Objection 1: It would seem that the Blessed Virgin cannot be called Christ's Mother in respect of His temporal nativity. For, as stated above (Q[32], A[4]), the Blessed Virgin Mary did not cooperate actively in begetting Christ, but merely supplied the matter. But this does not seem sufficient to make her His Mother: otherwise wood might be called the mother of the bed or bench. Therefore it seems that the Blessed Virgin cannot be called the Mother of Christ.

Objection 2: Further, Christ was born miraculously of the Blessed Virgin. But a miraculous begetting does not suffice for motherhood or sonship: for we do not speak of Eve as being the daughter of Adam. Therefore neither should Christ be called the Son of the Blessed Virgin.

Objection 3: Further, motherhood seems to imply partial separation of the semen. But, as Damascene says (De Fide Orth. iii), "Christ's body was formed, not by a seminal process, but by the operation of the Holy Ghost." Therefore it seems that the Blessed Virgin should not be called the Mother of Christ.

On the contrary, It is written (Mat. 1:18): "The generation of Christ was in this wise. When His Mother Mary was espoused to Joseph," etc.

I answer that, The Blessed Virgin Mary is in truth and by nature the Mother of Christ. For, as we have said above (Q[5], A[2]; Q[31], A[5]), Christ's body was not brought down from heaven, as the heretic Valentine maintained, but was taken from the Virgin Mother, and formed from her purest blood. And this is all that is required for motherhood, as has been made clear above (Q[31], A[5]; Q[32], A[4]). Therefore the Blessed Virgin is truly Christ's Mother.

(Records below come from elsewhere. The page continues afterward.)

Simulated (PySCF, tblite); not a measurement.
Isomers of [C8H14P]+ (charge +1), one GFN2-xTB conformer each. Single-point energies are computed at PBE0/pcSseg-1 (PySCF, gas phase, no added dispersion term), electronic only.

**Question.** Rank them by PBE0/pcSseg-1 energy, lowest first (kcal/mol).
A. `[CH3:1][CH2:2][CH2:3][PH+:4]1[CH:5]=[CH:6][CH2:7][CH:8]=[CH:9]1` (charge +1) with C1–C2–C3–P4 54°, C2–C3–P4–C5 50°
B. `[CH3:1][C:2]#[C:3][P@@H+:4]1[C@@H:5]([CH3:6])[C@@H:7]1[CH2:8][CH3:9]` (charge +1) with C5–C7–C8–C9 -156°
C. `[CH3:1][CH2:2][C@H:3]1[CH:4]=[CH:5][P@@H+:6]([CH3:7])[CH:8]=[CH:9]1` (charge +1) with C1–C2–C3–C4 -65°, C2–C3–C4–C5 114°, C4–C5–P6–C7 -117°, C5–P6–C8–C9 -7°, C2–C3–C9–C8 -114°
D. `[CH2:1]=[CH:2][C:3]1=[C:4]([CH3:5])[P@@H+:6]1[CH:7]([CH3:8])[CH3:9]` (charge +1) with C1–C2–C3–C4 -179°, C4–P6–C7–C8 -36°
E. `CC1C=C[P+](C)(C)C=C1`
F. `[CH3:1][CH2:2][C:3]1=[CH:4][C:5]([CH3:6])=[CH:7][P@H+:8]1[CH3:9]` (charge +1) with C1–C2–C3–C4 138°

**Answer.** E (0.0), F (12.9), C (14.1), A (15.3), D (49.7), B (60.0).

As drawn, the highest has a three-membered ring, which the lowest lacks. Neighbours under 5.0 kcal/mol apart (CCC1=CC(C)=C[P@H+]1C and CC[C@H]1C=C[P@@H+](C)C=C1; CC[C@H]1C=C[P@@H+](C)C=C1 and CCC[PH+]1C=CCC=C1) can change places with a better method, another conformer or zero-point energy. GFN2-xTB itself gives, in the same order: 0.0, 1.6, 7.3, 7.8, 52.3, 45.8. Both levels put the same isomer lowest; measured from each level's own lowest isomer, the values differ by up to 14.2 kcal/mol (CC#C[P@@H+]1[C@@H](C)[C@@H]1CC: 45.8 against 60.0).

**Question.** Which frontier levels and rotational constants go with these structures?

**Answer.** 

Reply to Objection 1: As stated above (Q[32], A[3]), not every generation implies fatherhood or motherhood and sonship, but only the generation of living things. Consequently when inanimate things are made from some matter, the relationship of motherhood and sonship does not follow from this, but only in the generation of living things, which is properly called nativity.

Reply to Objection 2: As Damascene says (De Fide Orth. iii): "The temporal nativity by which Christ was born for our salvation is, in a way, natural, since a Man was born of a woman, and after the due lapse of time from His conception: but it is also supernatural, because He was begotten, not of seed, but of the Holy Ghost and the Blessed Virgin, above the law of conception." Thus, then, on the part of the mother, this nativity was natural, but on the part of the operation of the Holy Ghost it was supernatural. Therefore the Blessed Virgin is the true and natural Mother of Christ.

Reply to Objection 3: As stated above (Q[31], A[5], ad 3; Q[32], A[4]), the resolution of the woman's semen is not necessary for conception; neither, therefore, is it required for motherhood.